This song from BOOK took a while for me to enjoy, and now I can't stop looping it! I'll write more when I'm not procrastinating literally everything. also, I need to find a better way to embed music than spotify.
This track from Join Us is one that I find very underrated. Flansburgh has a way of putting very complex emotion into his songwriting, and it really speaks to me. it makes me feel less alone, along with a few other songs from JF, including To A Forest and This Microphone.
This hidden gem of a song lies on TMBG's 1994 album John Henry. Its theatrical, operatic vocals are certaintly a deviation from the alternative rock sound of most of the album.
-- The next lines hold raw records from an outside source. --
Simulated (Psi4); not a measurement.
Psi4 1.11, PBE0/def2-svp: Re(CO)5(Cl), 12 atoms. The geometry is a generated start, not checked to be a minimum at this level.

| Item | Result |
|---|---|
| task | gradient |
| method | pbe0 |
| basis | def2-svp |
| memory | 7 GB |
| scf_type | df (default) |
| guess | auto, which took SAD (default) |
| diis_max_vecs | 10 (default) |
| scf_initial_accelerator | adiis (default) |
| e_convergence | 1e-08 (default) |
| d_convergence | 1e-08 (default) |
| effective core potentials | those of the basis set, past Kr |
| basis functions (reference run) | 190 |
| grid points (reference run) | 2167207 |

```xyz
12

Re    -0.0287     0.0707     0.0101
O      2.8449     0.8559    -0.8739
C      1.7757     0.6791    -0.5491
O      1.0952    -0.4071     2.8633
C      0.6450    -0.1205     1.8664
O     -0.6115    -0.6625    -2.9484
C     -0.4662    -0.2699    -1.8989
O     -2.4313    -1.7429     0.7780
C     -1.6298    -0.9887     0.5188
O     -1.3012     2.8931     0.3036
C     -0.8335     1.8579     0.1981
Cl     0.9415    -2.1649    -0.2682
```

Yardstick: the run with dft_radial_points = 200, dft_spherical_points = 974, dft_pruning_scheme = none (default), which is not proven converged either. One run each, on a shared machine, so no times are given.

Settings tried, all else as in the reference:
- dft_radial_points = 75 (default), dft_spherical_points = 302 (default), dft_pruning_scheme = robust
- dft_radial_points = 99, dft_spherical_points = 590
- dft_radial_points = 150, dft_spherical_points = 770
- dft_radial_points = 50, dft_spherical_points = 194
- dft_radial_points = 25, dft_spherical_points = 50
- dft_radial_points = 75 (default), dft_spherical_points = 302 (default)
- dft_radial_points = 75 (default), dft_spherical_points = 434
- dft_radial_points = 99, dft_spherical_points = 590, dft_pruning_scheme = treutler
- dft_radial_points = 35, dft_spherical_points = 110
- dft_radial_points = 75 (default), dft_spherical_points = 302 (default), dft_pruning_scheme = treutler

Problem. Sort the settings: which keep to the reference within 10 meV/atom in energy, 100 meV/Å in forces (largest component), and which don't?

John Flansburgh on O Do Not Forsake Me:
"As a little kid, I grew up around a lot of kind of traditional folk music which was about as ubiquitous in the 60s Harvard Square in Cambridge Massachusetts as hip hop is in the streets of NYC today. There was a certain kind of very dramatic yet very austere way of presenting these tradition songs/murder ballads/etc that you can hear in recordings by Ed McCurdy of the Weavers on his own, John Jacob Miles, Oscar Brand and many other men and women who loomed large in that Cambridge Ma folk scene (which I guess was essentially a satellite of the West Village). Often with spare instrumentation or simply sung. I found that style very arresting and was really drawn to how direct and irreducible the presentation made the songs and the stories in them sound. Nothing to mishear! It also seemed extremmmmely old fashioned and kinda out of time. So O Do Not Forsake Me the song is really reflecting on that form. Hudson Shad brought a lot of extra color too it and I really appreciate the “otherness” of it. I suppose may folks would find it unpersuasive or not fun enough for a band they expect to be poppy, but I am proud of it."
His insight into the style of this song made me love it even more. TMBG is fantastic with using genres often dismissed for not sounding like current popular music. The vocals on this song are not by either John, but from the vocal group Hudson Shad. In the 1993 demo, Flansburgh sings. For the album, though, they specifically wanted "a really profound, bassy voice [to] sing this song with all these theatrical qualities". The inspiration from traditional folk music draws attention to a sound which is extremely overlooked. The beauty in the simple a cappella arrangement is very striking, and I always love JF's more experimental work.